Off the grid in Cook County and still wanting the Internet

The electrons were still wet on the announcement Monday afternoon that Cook County was getting federal stimulus money for high-speed Internet access when Joe Buttweiler got another reminder of how much some people in the northeastern corner of Minnesota want it.

Buttweiler is the director of member services for Arrowhead Electric, the small, member-owned cooperative that delivers electricity to most of Cook County. Arrowhead landed the $16.1 million federal award to provide fiber optic cable in the next three years to every home on its electrical grid (plus in Grand Marais, the county seat, which gets electricity from another provider.)

It was the electrical grid that came into play for the resident who called Buttweiler Monday. He wasn’t on it.

Craggy, wooded, lake-filled Cook County is home to fewer than 6,000 people. Its remoteness and small population make it tough for industry to make money providing Internet service and as a result it’s the least served county in the state. It also is probably safe to say it has more residents living off the utility grid than a lot of other places.

So, Buttweiler’s caller wanted to say, even though he was off the grid, he was close and he wanted Internet access. Buttweiler said he wasn’t sure immediately how close “close” meant but he assured the person Arrowhead would figure out a way to provide service if it could.

The federal award is a huge step for Arrowhead, and getting the service to Buttweiler’s caller and everybody else in the county in a way that people can afford won’t be easy. Arrowhead is the latest small cooperative to venture into providing broadband access. Some rural telephone companies around Minnesota also have been pulling in federal stimulus money for the purpose.

Arrowhead has a partnership with a Missouri company, Pulse Broadband, to provide a fiber technology it says uses fewer lines of fiber for similar service and thus can save money.

There had been some confusion over Pulse’s involvement in recent weeks, Buttweiler said. Arrowhead pulled its application when it thought Pulse has shifted position and could no longer promise it would line up service providers. Pulse assured Arrowhead and the U.S. Department of Agriculture it will have providers for the phone service involved and will provide Internet service itself, Buttweiler said.

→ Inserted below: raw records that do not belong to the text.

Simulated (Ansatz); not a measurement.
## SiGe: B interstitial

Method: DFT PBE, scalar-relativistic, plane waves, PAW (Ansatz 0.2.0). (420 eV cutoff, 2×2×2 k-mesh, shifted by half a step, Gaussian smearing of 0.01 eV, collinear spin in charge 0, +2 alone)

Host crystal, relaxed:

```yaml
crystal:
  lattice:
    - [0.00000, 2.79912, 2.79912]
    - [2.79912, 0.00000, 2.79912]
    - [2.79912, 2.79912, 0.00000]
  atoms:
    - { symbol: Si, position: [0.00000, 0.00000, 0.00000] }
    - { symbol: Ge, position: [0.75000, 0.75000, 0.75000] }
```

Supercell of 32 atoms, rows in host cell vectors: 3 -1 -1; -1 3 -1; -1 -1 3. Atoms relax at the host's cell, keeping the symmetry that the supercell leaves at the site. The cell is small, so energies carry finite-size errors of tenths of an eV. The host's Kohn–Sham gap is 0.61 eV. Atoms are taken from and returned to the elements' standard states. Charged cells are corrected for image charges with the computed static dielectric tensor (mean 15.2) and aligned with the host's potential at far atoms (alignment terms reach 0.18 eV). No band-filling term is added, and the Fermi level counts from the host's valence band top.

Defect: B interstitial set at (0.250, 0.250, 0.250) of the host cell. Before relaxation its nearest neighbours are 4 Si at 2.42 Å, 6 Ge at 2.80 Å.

That got the application back on the burner, he said.

The award means local government won’t be playing the central role, as it does in, say Monticello and Windom. That’s a contrast with the Lake County award the same day, $66 million for service throughout that county and part of St. Louis County. Lake County will own that operation and hire a non-profit to run it.

Howard Hedstrom, owner of Hedstrom Lumber and a member of the Cook County-appointed group trying to corral better Internet access, was ecstatic Monday. He said the lack of a strong local government role will only add to popular support for Arrowhead’s project.

“Everyone I talked to so far is extremely excited,” Hedstrom said. “It was scary for them. They deserve a pat on the back.”